Coffee review

Natural decaf Laurina

Published: 2024-11-03 Author: World Gafei
Last Updated: 2024/11/03, There are always some people who can't accept caffeine for various reasons, but like the aroma and taste of coffee.

There are always some people who can't accept caffeine for various reasons, but like the aroma and taste of coffee. Therefore, in the past, we used manual treatment (such as Swiss water treatment) to remove caffeine from coffee beans as much as possible. The level of artificially processed decaf coffee has been improving, but there will always be people who think that its flavor will be worse than it was before caffeine was removed.

Scientists have also been trying to find ways to make the coffee fruit on the tree naturally decaf. In 1989, a team led by Mr. Andrea Illy, the third-generation head of Illy, a famous Italian coffee roaster, bought a batch of 185000 coffee saplings that an American company planned to throw away. In these seedlings, they found some natural varieties of bourbon species. The coffee fruit of this variety contains much less caffeine than ordinary Arabica coffee. The Illy team selected 15 sturdy "mother trees" from these seedlings for breeding and reproduction. El Salvador introduced this variety for experimental cultivation in 2000 and is now extended to other coffee-producing countries such as Costa Rica and Colombia. This breed is today's Laurina.

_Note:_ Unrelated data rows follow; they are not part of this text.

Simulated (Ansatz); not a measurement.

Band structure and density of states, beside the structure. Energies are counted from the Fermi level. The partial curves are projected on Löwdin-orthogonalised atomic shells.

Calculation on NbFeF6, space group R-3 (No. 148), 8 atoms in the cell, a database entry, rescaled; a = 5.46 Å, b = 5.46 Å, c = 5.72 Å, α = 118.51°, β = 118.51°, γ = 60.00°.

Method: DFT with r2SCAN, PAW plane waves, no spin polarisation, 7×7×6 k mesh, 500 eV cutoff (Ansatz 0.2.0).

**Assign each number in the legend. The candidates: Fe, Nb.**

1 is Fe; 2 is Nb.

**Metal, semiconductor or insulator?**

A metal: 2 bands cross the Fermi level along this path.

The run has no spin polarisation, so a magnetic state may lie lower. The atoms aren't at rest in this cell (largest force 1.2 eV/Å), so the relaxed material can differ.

At the same time as the Illy team cultivated this variety, Japanese coffee company UCC and French scientists are also collaborating on the breeding of natural low-caffeine coffee. They selected a bourbon variety almost the same as Laurina in Madagascar and named it Bourbon Pointu.

In recent years, in Brazil and many other countries, there are also small companies or individuals trying to cultivate natural low-caffeine coffee varieties.

At an auction early this morning, a batch of 23-pound Laurina coffee and raw beans from Colombia sold for more than $100 a pound. It is believed that this price will stimulate a group of coffee farmers' interest in growing natural decaf coffee.

Blessed are consumers who can't accept caffeine but like coffee.